According to Clarin, Livingston "will testify about the design of folding chairs, including the presence of equally competitive, but distinctive, folding chairs on the market and whether Clarin's B-back chair is non-functional." Joint Pretrial Order at Ex. E. "If scientific, technical, or other specialized knowledge will assist the trier of fact to understand the evidence or to determine a fact in issue," a properly qualified expert may testify as to his opinion on the matter. Fed.R.Evid. 702. Under Daubert, the court is required to perform a gate-keeping function by conducting a two-step analysis before admitting expert scientific testimony under Rule 702.
First, the court must determine whether the expert's testimony reflects scientific knowledge by assessing "whether the reasoning or methodology underlying the testimony is scientifically valid." Daubert, 509 U.S. at 592-93. "This requires the court to consider whether the testimony has been subjected to the scientific method, ruling out any subjective belief or unsupported speculation." Chapman v. Maytag Corp., 297 F.3d 682, 687 (7th Cir. 2002). Second, the court must determine "whether the evidence or testimony assists the trier of fact in understanding the evidence or in determining a fact in issue." Id., quoting Porter v. Whitehall Labs. Inc., 9 F.3d 607, 616 (7th Cir. 1993). In other words, "the suggested scientific testimony must "fit' the issue to which the expert is testifying." Id. In all cases, the "court must ensure that it is dealing with an expert, not just a hired gun." Tyus v. Urban Search Management, 102 F.3d 256, 263 (7th Cir. 1997).

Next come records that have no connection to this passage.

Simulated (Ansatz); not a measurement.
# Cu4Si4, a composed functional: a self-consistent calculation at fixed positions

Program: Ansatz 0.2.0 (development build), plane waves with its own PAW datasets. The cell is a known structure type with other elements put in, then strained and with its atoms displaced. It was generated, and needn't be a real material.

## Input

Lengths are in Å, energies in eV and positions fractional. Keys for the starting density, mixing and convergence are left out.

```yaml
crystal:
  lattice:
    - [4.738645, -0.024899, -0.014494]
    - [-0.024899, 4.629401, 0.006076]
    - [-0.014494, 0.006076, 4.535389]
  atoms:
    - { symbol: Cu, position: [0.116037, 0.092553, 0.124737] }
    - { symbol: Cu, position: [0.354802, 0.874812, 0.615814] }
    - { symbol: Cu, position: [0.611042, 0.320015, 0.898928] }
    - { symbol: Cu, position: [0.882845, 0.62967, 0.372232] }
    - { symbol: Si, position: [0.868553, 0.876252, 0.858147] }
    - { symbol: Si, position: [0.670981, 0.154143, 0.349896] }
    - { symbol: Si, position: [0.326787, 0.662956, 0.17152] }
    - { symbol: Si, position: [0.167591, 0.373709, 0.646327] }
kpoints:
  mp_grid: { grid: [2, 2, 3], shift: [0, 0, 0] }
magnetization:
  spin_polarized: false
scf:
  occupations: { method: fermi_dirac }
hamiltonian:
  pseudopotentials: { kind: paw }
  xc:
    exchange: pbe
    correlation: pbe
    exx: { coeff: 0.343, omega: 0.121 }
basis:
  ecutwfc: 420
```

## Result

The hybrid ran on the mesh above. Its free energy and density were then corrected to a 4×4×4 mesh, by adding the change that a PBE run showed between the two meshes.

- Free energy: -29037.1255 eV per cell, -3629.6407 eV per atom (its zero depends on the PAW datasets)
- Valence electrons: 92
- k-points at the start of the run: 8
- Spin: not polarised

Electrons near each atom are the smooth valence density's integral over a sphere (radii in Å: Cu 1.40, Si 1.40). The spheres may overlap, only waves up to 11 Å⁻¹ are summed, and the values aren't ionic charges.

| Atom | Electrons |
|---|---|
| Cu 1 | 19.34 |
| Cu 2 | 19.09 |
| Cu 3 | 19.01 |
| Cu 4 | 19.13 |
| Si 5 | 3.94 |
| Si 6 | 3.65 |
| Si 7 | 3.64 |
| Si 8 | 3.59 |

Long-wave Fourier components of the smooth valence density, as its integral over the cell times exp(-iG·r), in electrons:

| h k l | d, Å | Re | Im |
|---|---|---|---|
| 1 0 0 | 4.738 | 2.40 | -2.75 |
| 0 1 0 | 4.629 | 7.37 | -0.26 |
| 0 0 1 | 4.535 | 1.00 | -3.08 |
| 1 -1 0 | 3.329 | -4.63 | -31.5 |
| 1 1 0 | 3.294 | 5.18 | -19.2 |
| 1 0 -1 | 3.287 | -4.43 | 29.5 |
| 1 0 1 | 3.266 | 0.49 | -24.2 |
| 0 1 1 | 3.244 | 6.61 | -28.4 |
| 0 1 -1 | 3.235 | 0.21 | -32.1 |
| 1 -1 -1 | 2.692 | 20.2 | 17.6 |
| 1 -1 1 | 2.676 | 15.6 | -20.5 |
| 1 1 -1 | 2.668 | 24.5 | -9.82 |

Daubert sets forth a nonexclusive list of factors the court may consider in determining whether an expert's testimony is reliable: (1) whether the theory or technique can be and has been tested; (2) has been subject to peer review and publication; (3) has a known or potential rate of error; and (4) is generally accepted. Daubert, 509 U.S. at 593-94. The court must apply the Daubert factors even in cases where an expert eschews reliance on any rigorous methodology and instead purports to base his opinion merely on experience or training. Clark v. Takata Corp., 192 F.3d 750, 758 (7th Cir. 1999).
Based on the record, the court is unable to determine the methodology or reasoning, it' any, that serves as the basis for Livingston's opinions. It is undisputed Livingston did not conduct any scientific tests or experiments to arrive at his conclusion that the configuration of the B-back chair is non-functional. Nor does Livingston's report contain any factual, scientific or empirical data. supporting his conclusion. Although Livingston claims his report is based on his review of materials produced by the parties during litigation,*fn1 his report does not contain information culled from these sources. As the Seventh Circuit has pointed out,
[n]othing in either Daubert or the Federal Rules of
Evidence requires a district court to admit opinion
evidence which is connected to existing data only by
the ipse dixit of the expert. Either "hands-on
testing' or "review of experimental, statistical, or
other scientific data generated by others in the
field' may suffice as a reasonable methodology upon
which to base an opinion.
Clark, 192 F.3d at 758 (citations omitted). In sum, "[p]ersonal observation is not a substitute for scientific methodology and is insufficient to satisfy Daubert's most significant guidepost." Chapman, 297 F.3d at 688.
Nor has Livingston sufficiently connected his conclusions to his experience. If a witness is an expert based solely on experience, "the witness must explain how that experience leads to the conclusion reached, why that experience is a sufficient basis for the opinion, and how that experience is reliably applied to the facts." Advisory Committee Notes to Fed.R.Evid. 702. Livingston's report is devoid of any explanation connecting his conclusions to his experience.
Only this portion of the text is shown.